Mike Ashley's Frasers Group is in last-minute talks to save department store Debenhams, which announced its was entering a liquidation process last week. The collapse of Sir Philip Green's Arcadia Group, which operates numerous concessions across the Debenhams chain, tipped the business over the edge.

Debenhams had been in administration since April – its second administration in the space of a year – and had been marketed for sale by its investors with expressions of interest in all or parts of the business coming from Frasers Group, Reliance Retail, Marks & Spencer, Next and The Hut Group, which wanted its valuable online business.

Frustrated at what it said was a lack of information provided, Frasers walked away from sale talks with Debenhams advisers and it emerged last month that a surprise bidder in the form of JD Sports was in exclusive talks to take over the department store.

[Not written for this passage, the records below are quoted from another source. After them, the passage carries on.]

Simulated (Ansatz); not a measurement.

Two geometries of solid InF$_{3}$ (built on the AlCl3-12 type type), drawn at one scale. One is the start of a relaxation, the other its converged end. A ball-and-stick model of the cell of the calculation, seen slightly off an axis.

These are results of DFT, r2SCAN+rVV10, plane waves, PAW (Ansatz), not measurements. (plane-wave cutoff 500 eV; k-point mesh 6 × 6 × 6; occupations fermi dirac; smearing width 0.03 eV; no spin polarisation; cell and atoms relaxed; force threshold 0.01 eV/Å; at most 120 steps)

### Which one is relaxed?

However when it became clear that Arcadia was going into administration – its fate and Debenhams being so closely linked – JD walked away and a liquidators were appointed to Debenhams. Seeing his chance to swoop on a business he had eyed since 2014, Ashley made its move. While a deal is far from certain, should it go ahead it would mark the conclusion of a remarkable and dogged campaign by Ashley and mark the start of a new chapter in the 242-year history of a British high street icon.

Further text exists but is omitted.